According to reports, both the UK and German administrations are looking to protect jobs in the potential merger deal of the Vauxhall and PSA group.
Reports said that authorities were apprehensive following PSA Group’s announcement that it was in talks to take over General Motors’ loss-making European business Opel. Opel has thousands of workers at its plants in Germany and UK arm Vauxhall.
UK’s business Secretary Greg Clark said in a statement that he would make a “strong case” for the companies to keep manufacturing in the UK. He reportedly met with union officials to discuss the future of Vauxhall, which employs 4,500 staff at plants at Ellesmere Port and Luton.

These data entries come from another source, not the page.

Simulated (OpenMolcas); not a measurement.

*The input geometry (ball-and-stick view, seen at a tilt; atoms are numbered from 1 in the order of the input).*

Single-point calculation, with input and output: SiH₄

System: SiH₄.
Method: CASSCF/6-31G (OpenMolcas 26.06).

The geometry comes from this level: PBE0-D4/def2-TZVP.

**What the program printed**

In the meantime, Germany’s officials has also showed their concerns and frustrations with the possible deal.
German economy Minister Brigitte Zypries said it was “unacceptable” that Opel and French firm PSA had not referred ministers or unions before going ahead with the discussions.
Spokesperson of German Chancellor Angela Merkel said that the officials will discuss the deal with the French government in an effort to limit the potential impact on German workers, Chancellor Angela Merkel’s spokesman said.
With an aim to hold the outrage, General Motors (GM) chief executive Mary Barra reportedly travelled to Germany to answer questions about the deal on Wednesday.
Maker of Peugeot cars, PSA group also revealed that its chief executive Carlos Tavares is planning to meet senior German officials, possibly including Mrs Merkel, in the coming days.
Opel employs about half its workers, about 19,000 people, in Germany.
PSA group’s, which is partially owned by the French state, proclamation comes a week after US car-maker giant GM posted a loss of $257 million from its European operations last year. Which also marks the 16th consecutive loss-making year for the giant in Europe, bringing its cumulated losses on the area since 2000 to above $15 billion.